Last night, "World War 3" started trending on Twitter in response to a US airstrike near a Baghdad airport that killed the commander of the Iranian Islamic Revolutionary Guard Corps' Quds Force, Qasem Soleimani among other top Iranian and Iraqi military officials. I'm not convinced this will start a war. Rather, I think this is a continuation of the global shift away from formal declarations of war and toward discretionary uses of military force to punctuate foreign policy.
Who Was Qasem Soleimani?
If you ask the Trump administration, they will say that they killed a commander of a terrorist organization. While it is technically true that George W. Bush's Treasury Department designated the Quds Force a terrorist organization under definitions outlined in an executive order signed in response to 9/11 and that Donald Trump declared the Islamic Revolutionary Guard Corps a terrorist organization in an executive order last year, these facts require heavy contextualization.
The Islamic Revolutionary Guard Corps is simply the Iranian military, and the Quds Force is its special operations unit. That is, the US considers the military of an entire country a terrorist organization. The justification given is that the Quds Force in particular, and the military generally sponsors what are designated by the US to be terrorist organizations in foreign countries.
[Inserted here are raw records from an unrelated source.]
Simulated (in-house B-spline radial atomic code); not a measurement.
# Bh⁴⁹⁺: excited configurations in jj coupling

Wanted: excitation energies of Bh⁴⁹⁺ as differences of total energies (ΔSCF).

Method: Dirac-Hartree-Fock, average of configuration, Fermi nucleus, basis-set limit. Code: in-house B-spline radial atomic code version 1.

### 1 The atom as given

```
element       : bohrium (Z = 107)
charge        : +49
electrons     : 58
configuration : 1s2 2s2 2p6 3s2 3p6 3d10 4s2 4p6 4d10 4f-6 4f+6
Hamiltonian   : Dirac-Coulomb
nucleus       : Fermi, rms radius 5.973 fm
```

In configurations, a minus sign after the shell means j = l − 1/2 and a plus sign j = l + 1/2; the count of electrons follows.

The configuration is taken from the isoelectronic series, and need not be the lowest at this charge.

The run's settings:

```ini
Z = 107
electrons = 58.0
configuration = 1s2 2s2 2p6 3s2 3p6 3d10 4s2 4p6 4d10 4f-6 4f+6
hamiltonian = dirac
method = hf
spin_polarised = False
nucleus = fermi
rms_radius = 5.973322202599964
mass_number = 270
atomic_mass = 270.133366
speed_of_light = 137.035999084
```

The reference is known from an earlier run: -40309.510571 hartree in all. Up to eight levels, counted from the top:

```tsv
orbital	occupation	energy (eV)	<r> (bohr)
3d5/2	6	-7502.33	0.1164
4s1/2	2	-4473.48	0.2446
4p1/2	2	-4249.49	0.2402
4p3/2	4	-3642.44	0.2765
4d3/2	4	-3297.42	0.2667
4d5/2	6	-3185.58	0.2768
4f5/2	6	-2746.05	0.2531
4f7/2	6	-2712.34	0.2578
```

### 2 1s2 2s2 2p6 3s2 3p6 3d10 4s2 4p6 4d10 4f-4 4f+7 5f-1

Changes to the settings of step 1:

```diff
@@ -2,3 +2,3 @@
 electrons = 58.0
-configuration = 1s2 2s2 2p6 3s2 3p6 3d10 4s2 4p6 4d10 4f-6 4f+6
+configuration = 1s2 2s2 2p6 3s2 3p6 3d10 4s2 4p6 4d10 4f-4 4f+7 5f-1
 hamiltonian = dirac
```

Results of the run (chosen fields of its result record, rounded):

It must be noted that the US also has a special operations command within the military commonly called SOCOM, and like the Quds force, it works with local militias and paramilitaries to achieve military aims in foreign countries. Units such as the Delta Force, Navy SEALS, and the Green Berets all fall under SOCOM. Assassinating Soleimani was the equivalent of killing four-star US General Richard D. Clarke.
Does This Mean War?
At least by early 20th century standards, this would be an act of war. Increasingly, however, US military policy has been to engage in aggressive operations on an ad hoc basis. Following World War II, the US began developing special forces in the various branches of the military independent of each other. These were all consolidated under the Reagan administration in 1987 under SOCOM in response to the failure of Operation Eagle Claw to rescue the hostages in the Iran Hostage Crisis.
Reagan had especially made it a habit of using special forces to exact US foreign policy goals, sending them into Grenada, Nicaragua, and El Salvador. In addition to special forces operations, Reagan oversaw numerous one-time military operations designed to send a message to the adversary of the moment. This policy was continued by successive presidents, both Republican and Democrat.
This act is certainly the most extreme form of these discretionary strikes. As far as I'm aware, no publicly announced US military operation has taken out the military commanders of a foreign country. If, as I suspect, this act does not result in a formal declaration of war, it will confirm that we are in a post-war age.
And it makes sense for Iran to play along, too. Wars are extremely costly and unpopular and put military command under the purview of the legislature and international laws of war. Discretionary strikes, on the other hand, require no oversight and are easier to build a compelling narrative around. Further, they require no commitment to further military strikes, nor a clearly stated strategic vision for victory.
Expect military actions to become more common as a tool of foreign policy. Expect an escalating state of ostensible war without any formal declaration. A war that never starts can never end. War is dead.